Ever since I started high school, my dad has been pressing me about the importance of having a hobby. For years, I danced, played soccer, got involved in activities and programming at school, and have held part-time jobs galore – what more could he want from me? Didn’t any of those things constitute a hobby? Not according to my father, they didn’t. I was constantly struggling with what the concept of a hobby meant and what good having one would really do me. It wasn’t until I got to college that I really came to understand the importance of having that “something else.”
If you have read any of my past articles, you’ll know that I came into college as a dance major. All throughout my childhood and early teen years, I considered dance a hobby but once I moved to a performing arts high school, it became much more than a hobby. It became my passion. A passion I carried with me into college. Dance became my school, it became my work, it became all of the key factors of a person’s life that are no longer considered “leisurely activities” or something that you do “just for fun.” Dancing was no longer my way to de-stress from the angst of school and work because it now was my school and work. Everything in my life revolved around dance, dance classes, dance rehearsals, teaching dance, studying for dance or creating dance-based projects. There was no break.

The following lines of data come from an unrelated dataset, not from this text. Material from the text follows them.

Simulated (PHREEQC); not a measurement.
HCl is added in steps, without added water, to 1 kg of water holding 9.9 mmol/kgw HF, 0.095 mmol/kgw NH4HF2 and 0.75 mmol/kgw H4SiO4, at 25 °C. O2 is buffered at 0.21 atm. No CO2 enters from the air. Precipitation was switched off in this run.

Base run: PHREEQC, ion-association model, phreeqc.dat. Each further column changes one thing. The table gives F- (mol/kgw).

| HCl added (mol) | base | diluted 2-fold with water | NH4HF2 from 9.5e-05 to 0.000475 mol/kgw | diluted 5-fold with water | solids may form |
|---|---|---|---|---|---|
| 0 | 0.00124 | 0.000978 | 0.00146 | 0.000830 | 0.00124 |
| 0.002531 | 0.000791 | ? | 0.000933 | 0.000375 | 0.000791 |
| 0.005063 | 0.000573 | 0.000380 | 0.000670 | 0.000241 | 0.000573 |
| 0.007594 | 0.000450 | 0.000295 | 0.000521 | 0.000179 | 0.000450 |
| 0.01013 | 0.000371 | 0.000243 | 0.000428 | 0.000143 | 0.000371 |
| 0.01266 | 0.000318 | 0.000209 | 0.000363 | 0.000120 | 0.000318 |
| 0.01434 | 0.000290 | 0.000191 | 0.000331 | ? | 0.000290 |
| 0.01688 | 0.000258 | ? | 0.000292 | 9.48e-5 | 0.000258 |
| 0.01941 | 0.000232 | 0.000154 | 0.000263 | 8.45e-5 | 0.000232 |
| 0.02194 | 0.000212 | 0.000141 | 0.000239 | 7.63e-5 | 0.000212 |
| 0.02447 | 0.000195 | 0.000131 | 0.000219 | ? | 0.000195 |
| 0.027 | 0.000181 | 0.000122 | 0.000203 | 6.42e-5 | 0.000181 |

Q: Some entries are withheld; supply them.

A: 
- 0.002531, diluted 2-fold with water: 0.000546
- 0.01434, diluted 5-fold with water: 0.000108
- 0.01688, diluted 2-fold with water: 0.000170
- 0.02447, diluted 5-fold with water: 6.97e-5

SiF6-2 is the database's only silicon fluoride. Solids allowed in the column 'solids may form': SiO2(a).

As much as I loved dance and miss it since I have stopped, I knew it didn’t hold the same value and role in my life as it once had. As I watched dance come to play a more vital role in my life, I sought to find another activity, or hobby, that would alleviate the pressures from school and work. It had to be something completely unrelated to what I was doing everywhere else. Lucky for me, I didn’t have to look that far. I got my first camera in my sophomore year of college and was hooked on it ever since. Photography is my way of stepping out into the world and offering it something other than movement. I find it relaxing to comb through pictures I have taken and edit them until I get them just where I want them too. I love being able to tell a different story through a series or arrangement of pictures. It’s a different art form but it isn’t dancing.
I almost fell into the trap again by taking on a photography minor. I was so excited about photography that I felt it would be good to take on a minor. After about two terms of this, I realized what I was doing. I was making photography something related to school. My projects became homework and going out on a shoot became more restrictive and guided by the scope of the class. I quickly recognized the trap I was falling into and dropped the minor. The thing about a hobby is that it has got to be something that excited you without the pressure of a due date or someone else’s governance. Over time, things for work and school become mundane and a chore. Whereas a hobby should always be an escape from all of that, something to distract and excite you.
With the burden and pressures of being a college student, I cannot stress the importance of this enough. We all need some sort of mental break. We all need something to focus on in that wee bit of free time we all pretend we never see (yeah, I said it). It could be an activity like sewing, rollerskating, reading, drawing, designing, researching, collecting, hiking, bird-watching or building model airplanes. It could be more of an interest or subject area you explore and become an expert in like cars, horses, fashion, or the art of latte making. Hobbies aren’t hard to find, in fact, for many people, their life-long passions all began as hobbies. But even if that’s the case, it’s always important to find something else: give yourself that break. Enjoy life to fullest; everything you enjoy in life doesn’t have to be so serious.